The first harvest celebration at Plymouth Colony is considered the basis for our modern day Thanksgiving. During this celebration the Pilgrims gave thanks for those who had survived the first winter, the food they had collected and for the meat brought to them by the native Wampanoag Indians. The first harvest celebration was longer than modern Thanksgiving - it lasted three days!
When Did Thanksgiving Become an Official Holiday?
Although the first unofficial Thanksgiving celebration took place in 1621, the holiday wouldn't become official for over 200 more years! It was only during Abraham Lincoln's term in office that he declared Thanksgiving a National Holiday, declaring the fourth Thursday of November as the day the holiday would be celebrated in 1863. The United States Congress made Thanksgiving an official national holiday in 1941.
Writer Sarah Josepha Hale (who wrote the song "Mary Had a Little Lamb") wrote over 17 letters to President Lincoln to convince him to make Thanksgiving a national holiday.
Fun Facts About Macy's Thanksgiving Parade
Do you watch the Macy's Thanksgiving Day parade on TV? This famous parade has been going on for about 100 years! It was first established in the 1920s, and the early parades featured live animals from the Central Park Zoo. Other fun parade facts include:
- Snoopy is the character who has appeared the most in the paraded with 39 appearances.
- The balloons in the parade have to be guided by special "balloon pilots."
- The parade takes an entire year to plan.
- The original parade route was six miles long. Now it's only 2.5 miles.
- If you visit New York city, you can see the balloons get inflated the day before the parade.
Thanksgiving Helped Create Frozen Dinners
In 1953, the food company Swanson ended up with too much turkey - they had ordered 260 tons! To make use of the turkey, the company came up with the idea of frozen dinners, using the turkey and dressing with gravy, peas, and sweet potatoes in an aluminum tray. Next time you eat a frozen dinner, you can think of how Thanksgiving made it possible.
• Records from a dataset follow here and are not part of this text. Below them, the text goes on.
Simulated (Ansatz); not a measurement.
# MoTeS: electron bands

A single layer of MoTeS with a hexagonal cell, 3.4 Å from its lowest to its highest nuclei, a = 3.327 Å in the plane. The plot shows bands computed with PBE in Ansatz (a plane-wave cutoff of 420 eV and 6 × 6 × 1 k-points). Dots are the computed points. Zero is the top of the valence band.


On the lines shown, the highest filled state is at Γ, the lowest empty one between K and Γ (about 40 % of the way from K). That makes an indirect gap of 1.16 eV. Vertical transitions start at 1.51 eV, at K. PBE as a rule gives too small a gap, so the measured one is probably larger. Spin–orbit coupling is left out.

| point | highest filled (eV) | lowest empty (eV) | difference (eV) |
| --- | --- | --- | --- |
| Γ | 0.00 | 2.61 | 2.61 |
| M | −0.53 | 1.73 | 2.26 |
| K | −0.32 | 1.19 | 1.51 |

Thanksgiving Pumpkin Pie Facts
You probably know that pumpkin pie is a Thanksgiving food kids love to eat, but did you know the first modern pumpkin pie recipe was made in 1796? It was called "Pompkin Pudding." They may have eaten pumpkins at the First Harvest, but pumpkin pie hadn't been invented yet. More fun facts about pumpkin pie:
- The top states for producing pumpkins in America are Illinois, Ohio, Indiana, California, and Pennsylvania, with Illinois producing the most pumpkins.
- Over 1.5 billion pounds of pumpkin are produced each year in the U.S.!
- Around 50 million pies are eaten each year at Thanksgiving.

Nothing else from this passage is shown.